Friday, December 18, 2009

You Should/Should Not Review Movies

My post about things I didn’t get around to reviewing got me thinkin’. Back when I started Doomed Moviethon I told an acquaintance who runs his own DVD Studio about my little internet venture and he told me I was an asshole. Okay that’s not exactly what he said but dude who shall remain nameless inferred that I was joining of the ranks of a bunch of douchebags. He said that anyone who asks him for screeners are leeches and crooks. He went on to tell me that he was sure that I would never be like that but yes, anyone who asks DVD companies for screeners are pieces of shit. So without calling me an asshole, he called me an asshole.

Four and a half years later, I think he was half right. Well, about me anyway. I requested (not from the dude who shall remain nameless) and received screeners for many, many films and things turned out okay there were some slightly dicey times mixed in there. So here is some advice for anyone who is considering starting their own movie review site and going about the embarrassing, humbling and greedy task of obtaining screeners. (This is where I expect I will look like a complete dick and an egomaniac but oh well, thems the breaks.)

One. Make sure you have a mountain of free time because you will be bombarded with films. It will start as a trickle at first and then it will snowball out of control. And know this: you’ll never be able to watch everything. For a while, I was getting too many things to review and it didn’t seem like I could ever get back to what I really wanted to review (movies I loved). More importantly, I ended up feeling and looking like a dick when I wasn’t reviewing stuff in a timely manner (or at all). This is why I have drastically changed my review policy. Nowadays, I accept very few review submissions whatsoever. Part of this is my jaded side that is tired of indie horror movies and the other part is me finally admitting to myself that it’s just too much and I just want to watch and review whatever the damn hell I want to. Which leads to…

Two. Prepare yourself to watch things you would never, ever watch on your own. This is most difficult for me. I have such a huge backlog of things that I want to watch/review for Doomed Moviethon that anything that gets in the way pisses me off. But I started this mess so I have to take what folks send me and give it a fair shake. And somehow this always leads to porn, usually of the softcore variety. I really, really don’t want this stuff and have said as much to DVD companies but they send it anyway. I’m a dang prude and reviewing spank material is so far out of the realm of what I want for Doomed Moviethon that I just won’t do it. I have caved a few times and reviewed some moderately raunchy stuff but usually it was because there was a good moving surrounding the sex scenes. No more vintage bondage loops please.

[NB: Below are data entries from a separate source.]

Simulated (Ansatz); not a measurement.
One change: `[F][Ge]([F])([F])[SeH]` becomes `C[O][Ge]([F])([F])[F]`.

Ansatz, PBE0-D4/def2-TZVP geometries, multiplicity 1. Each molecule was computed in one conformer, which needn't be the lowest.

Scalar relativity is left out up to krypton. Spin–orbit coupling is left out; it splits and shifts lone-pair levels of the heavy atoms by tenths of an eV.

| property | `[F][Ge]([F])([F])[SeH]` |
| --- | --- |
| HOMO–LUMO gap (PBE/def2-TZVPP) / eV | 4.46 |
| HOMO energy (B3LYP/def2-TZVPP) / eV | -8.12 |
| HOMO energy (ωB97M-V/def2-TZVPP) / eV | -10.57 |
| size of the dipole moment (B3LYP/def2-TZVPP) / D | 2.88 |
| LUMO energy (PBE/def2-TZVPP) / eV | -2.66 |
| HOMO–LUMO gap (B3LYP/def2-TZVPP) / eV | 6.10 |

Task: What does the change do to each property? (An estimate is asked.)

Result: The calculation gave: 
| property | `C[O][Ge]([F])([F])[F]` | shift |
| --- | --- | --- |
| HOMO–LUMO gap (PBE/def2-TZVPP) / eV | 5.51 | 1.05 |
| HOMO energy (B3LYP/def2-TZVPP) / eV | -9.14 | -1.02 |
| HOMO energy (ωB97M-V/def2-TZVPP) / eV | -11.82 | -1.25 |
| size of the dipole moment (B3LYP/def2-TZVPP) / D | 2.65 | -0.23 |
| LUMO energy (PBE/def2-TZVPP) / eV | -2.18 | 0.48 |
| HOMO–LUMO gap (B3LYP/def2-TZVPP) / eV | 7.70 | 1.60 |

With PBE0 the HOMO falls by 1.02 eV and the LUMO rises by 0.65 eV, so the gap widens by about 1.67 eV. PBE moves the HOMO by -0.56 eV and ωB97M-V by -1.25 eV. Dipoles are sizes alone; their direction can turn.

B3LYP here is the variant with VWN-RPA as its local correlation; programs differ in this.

Three. Be ready to defend your review. I have had angry directors write to me after I slammed their movie and I was kind of freaked out. I've had things like "hey, I was working on a small budget" so you have to appreciate my utter incompetence as a filmmaker. The unquoted part of that last sentence is what they were really saying but didn’t know it. Or "if I'd made some brainless zombie flick in my backyard like -insert random director's name here-, then you probably would have given me a good review!" This is so not true. What I like in independent horror films is originality and if there isn’t any of that stuff, then style. Style over substance is my dang credo (I didn’t have a credo until just now).

Like every movie reviewer, I have aspirations of being a filmmaker too (just not a talented one). If I write, film, edit, score and release a piece of shit, I’m not going to start getting mad when people tell me it’s a piece of shit. I will already know. How do people not already know? But hey, if I hated a film, I hated a film. I'm not going to go back and soften my language or delete the negative aspects of a review just to please people. Screw that noise. And this leads to…

Four. Don’t be surprised if you get things that are too awful to review. This will happen. I have chosen on a few occasions to pretend I never got something or just go silent when someone sends me a follow-up email. There are movies out there that I hate so much, I refuse to write word one about. Some folks have put a great deal of love into their little movies and I don’t want to just go on a blistering vomitous tirade about how profoundly terrible their film is. If I can’t find one single redeeming quality about the movie or I know deep down that it is good but there is one glaring pet peeve that ruins the whole film in my eyes, chances are, I won’t go there. Sounds cowardly? It is. I don’t want to rip someone (who might be a good person) a new one just because I have the platform to do so. If a major studio produced a turd, yeah I’ll go off on it. But I still feel the need to protect the little guy once in a while. (I know this sounds insanely hypocritical after what I said in Three but hey, I’m complicated.)

Five. Be really, really open-minded (like I used to be). It is easy to get jaded. At first, I liked everything people sent me. It felt so good to be like a real horror movie review site that I might have given some unfairly good reviews to some pretty bad films. But no more! I promise. (Sorry if I got anybody’s hopes up several years ago.) The thing that annoys me to no end about indie horror are all the dang references and in-jokes to the director’s favorite films. If they’re subtle and it takes me the second or third viewing to even notice the reference… Good. If you have an Evil Dead poster hanging up in the main character’s bedroom… Bad. Don’t do that. Please don’t film an entire scene of dialogue in front of your fucking DVD collection. Yes, I’m getting off the topic here.

So yeah, the main thing is that you have to love movies and if you keep an open mind, you will see things that you didn’t think you’d be into but will blow your dang mind. My advice* is to review everything that people send you even if you get swamped or you didn’t like the movie. That way, even if the director sends you a surly email about your negative (though hopefully not hostile) review, you can rest easy knowing that at least you tried to give every film, big or small, a chance.